How to view intermediate steps in ODESolver during runtime without excess allocations?

I am new to Julia and have been solving an ODE problem using the integrator interface. I want to view the intermediate steps (and use the intermediate steps in another function to perform some calculations) as the integrator solves the problem. This is how the code looks now:

prob = ODEProblem(differential_eq, u0, tspan, p)
integrator = OrdinaryDiffEq.init(prob, alg(), save_everystep = false, maxiters = max_steps*1e5, abstol=1e-8, reltol=1e-8, callback=callbacks; kwargs...)   

for integ in integrator
   fun(integ)    # Note: this function doesn't changes the values inside integ
end

This works fine, but while looking at the allocations, it seems this method allocates more memory than just using save_everystep, and performing the calculations afterward. As far as I understand, this extra allocation is coming from getproperty, specifically when I am trying to access the time steps or intermediate steps by doing i.t or i.u. I was wondering if there is a way to do this without allocating the extra memory.
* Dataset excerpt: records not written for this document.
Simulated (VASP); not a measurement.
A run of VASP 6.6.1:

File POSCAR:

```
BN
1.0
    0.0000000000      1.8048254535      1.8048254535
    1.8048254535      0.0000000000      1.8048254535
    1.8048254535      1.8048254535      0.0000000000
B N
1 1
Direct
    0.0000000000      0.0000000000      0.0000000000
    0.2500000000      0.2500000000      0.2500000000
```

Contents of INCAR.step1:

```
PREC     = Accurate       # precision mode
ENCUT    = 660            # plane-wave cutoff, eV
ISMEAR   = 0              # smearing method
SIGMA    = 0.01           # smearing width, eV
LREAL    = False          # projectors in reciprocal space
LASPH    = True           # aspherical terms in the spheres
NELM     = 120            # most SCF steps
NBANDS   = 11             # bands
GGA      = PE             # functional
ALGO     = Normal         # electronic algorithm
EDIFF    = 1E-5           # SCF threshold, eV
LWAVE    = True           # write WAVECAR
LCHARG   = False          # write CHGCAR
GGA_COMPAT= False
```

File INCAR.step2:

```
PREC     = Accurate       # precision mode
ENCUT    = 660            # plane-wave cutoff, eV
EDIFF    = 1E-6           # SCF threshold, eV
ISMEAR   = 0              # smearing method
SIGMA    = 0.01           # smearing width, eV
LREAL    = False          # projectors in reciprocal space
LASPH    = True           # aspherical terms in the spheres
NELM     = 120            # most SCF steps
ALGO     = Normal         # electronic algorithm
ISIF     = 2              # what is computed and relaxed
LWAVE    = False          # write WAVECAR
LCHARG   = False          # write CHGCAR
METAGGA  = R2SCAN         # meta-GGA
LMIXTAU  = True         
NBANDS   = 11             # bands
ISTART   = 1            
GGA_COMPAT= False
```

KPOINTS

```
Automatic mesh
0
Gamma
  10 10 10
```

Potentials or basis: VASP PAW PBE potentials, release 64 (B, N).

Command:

Any help regarding this is appreciated!

Hi and welcome to the forum! :wave:

Did you try to wrap the whole code inside a function? As mentioned in the Performance Tips · The Julia Language using global variables should generally be avoided.

If the same behavior appears also without using global variables, it would be helpful to share a full working example of the code that can be copy-pasted to run and investigate the issue.

Hi Sevi! Thanks for your answer. The code is already inside a function, and there are no global variables.

Here is simplified version of the code that illustrates the issue:

using OrdinaryDiffEq
using BenchmarkTools

function diffeq(u, p, t)
    return -0.5 * u
end 

function integrate(alg=OrdinaryDiffEq.RK4)
    
    tspan = (0, 1e3)

    u0 = 1

    prob = ODEProblem(diffeq, u0, tspan)
    integrator = OrdinaryDiffEq.init(prob, alg(), save_everystep = false, maxiters = 1e4, abstol=1e-8, reltol=1e-8) 
    x = 0.0
    for i in integrator
        x = i.u 
    end
end 

@benchmark integrate()

Memory estimate: 32.52 KiB, allocs estimate: 1040.

#commenting out x = i.u and running @benchmark

Memory estimate: 25.39 KiB, allocs estimate: 632.

Running @benchmark on this would allocate almost twice the number of allocations it does if you comment out the x = i.u line inside the loop for the integrator. In my code I run the integrator multiple times, and hence the allocation difference gets much higher. I hope this describes the issue better and if so, is there a more efficient way to do this?

Check the profile. Where does the flame graph say the allocations are coming from?

Hi Chris! There seems to be two sources of allocations. First, getproperty seems to trigger some excess allocations.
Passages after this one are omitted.